But it got Johnson in hot water, and he was not pleased with Bissell. Johnson had carefully not spoken to the Air Force or the Pentagon about the bomber version of the Blackbird. He knew LeMay wouldn’t like a black challenge to his silver planes. But now he hurried to Washington to work his charm on the bypassed generals. Later in 1962, when the B-70 was cut back from ten planned planes to four, LeMay blamed Johnson.
Finally, the two men met at the Skunk Works. Their aides drew back as they walked and conferred, the cigar smoke trailing behind them. By the end of the day, it appeared Johnson’s charm had had an effect. LeMay seemed all set to order bombers and recon Blackbirds—an entire black air force. But by the end of the year, only the SR-71—the reconnaissance version—had been ordered.
With the SR-71, SAC got its own Blackbirds, and while it used them to spy on distant countries—the Soviet Union and China excepted—their ostensible job was something called “post-strike reconnaissance.” The SR-71s came in handy in 1973, when the United States eased tensions in the Mideast by offering the Soviets photographic proof of Israeli positions. The Soviets had threatened intervention; now they backed off.
Primarily, though, the SR-71s were supposed to be part of SAC’s main “deterrent” mission—fighting nuclear wars. The SR-71s’ job would be to fly over the Soviet Union in the event of nuclear war, after the bombs and missiles had fallen, and “assess battle damage.” What they did do was simple intelligence gathering, flying over trouble spots, and, after the A-12s were phased out in 1968, they did it for the CIA as well as the Air Force.
But to keep up the original premise, SR pilots had to go through the monthly ritual of refresher courses in post-nuclear-battle damage assessment, learning to distinguish what cities were in need of additional blows and on which targets another nuke would simply, in the infamous phrase of the overkill era, “bounce the rubble.” The exercise struck the pilots as not only pointless but grim and surreal.
Secretary of Defense Robert McNamara was looking at different kinds of planes. McNamara—“Mack the Knife,” the contractors called him—was pushing the THX for both the Air Force and the Navy.
Both the Air Force and the Navy hated it—if only because it forced them to share. McNamara not only killed the Blackbird but put in motion the process that would destroy the tooling to produce it. The Skunk Works buffs all know the dark day: On May 5, 1970, Kelly Johnson was ordered to sell the dies and jigs for the fastest, highest-flying airplane in history as scrap for just a few cents a pound.

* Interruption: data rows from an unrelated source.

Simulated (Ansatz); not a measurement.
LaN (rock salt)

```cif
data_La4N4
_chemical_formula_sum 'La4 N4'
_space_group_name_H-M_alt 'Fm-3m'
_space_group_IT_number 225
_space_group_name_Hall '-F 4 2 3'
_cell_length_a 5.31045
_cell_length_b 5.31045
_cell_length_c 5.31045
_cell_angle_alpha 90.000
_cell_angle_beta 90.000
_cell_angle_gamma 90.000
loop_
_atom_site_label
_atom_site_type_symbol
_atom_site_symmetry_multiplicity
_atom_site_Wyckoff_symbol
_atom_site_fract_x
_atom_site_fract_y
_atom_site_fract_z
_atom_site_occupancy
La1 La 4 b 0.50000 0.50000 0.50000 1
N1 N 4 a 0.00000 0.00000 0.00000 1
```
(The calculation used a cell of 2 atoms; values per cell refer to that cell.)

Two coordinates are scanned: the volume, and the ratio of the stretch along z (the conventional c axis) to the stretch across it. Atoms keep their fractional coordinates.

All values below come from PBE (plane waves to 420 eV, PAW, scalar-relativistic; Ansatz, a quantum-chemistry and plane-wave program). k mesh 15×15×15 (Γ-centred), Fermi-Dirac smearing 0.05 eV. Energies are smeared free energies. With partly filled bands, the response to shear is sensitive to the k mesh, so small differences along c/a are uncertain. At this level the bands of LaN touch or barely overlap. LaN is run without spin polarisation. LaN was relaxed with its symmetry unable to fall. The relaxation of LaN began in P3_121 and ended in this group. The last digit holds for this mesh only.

But the symbolic end had come on June 26, 1968, when a group of high-level CIA officials, pilots, and pilots’ families assembled on the caliche at Groom Lake. Each of the living agency pilots, and the families of those who had died, were presented the agency’s highest award, the Intelligence Star. At last wives got a glimpse of the strange place to which their husbands had been disappearing. But there would be no public acknowledgment of the existence of the CIA Blackbird for another two decades.
12. Low Observables
The Blackbird had succeeded because of the great speed and altitude at which it flew. But before the plane ever took off, the Skunk Works people knew it could never safely fly over the Soviet Union. Constantly improving Soviet radars, such as the one the Pentagon called Tall King, could spot it even if the human eye could not.
The Blackbird looked as if it had been shaped for speed, but the knifelike extensions of its fuselage, called chines, which made it look like a sword with wings, had been designed to elude radar. Future airplanes would take their shapes less from the wind tunnel than from radar test chambers and be sculpted not by shock waves but by electromagnetic ones.
In the 1860s and ’70s, in quiet labs at King’s College London and Cambridge, the Scottish physicist James Clerk Maxwell theorized that light, electricity, magnetism, and what would later be called radio- and microwaves were all related. In his 1873 Treatise on Electricity and Magnetism, he told how they shared the properties of reflection and refraction, diffraction and polarization. Here lay the origins of radar.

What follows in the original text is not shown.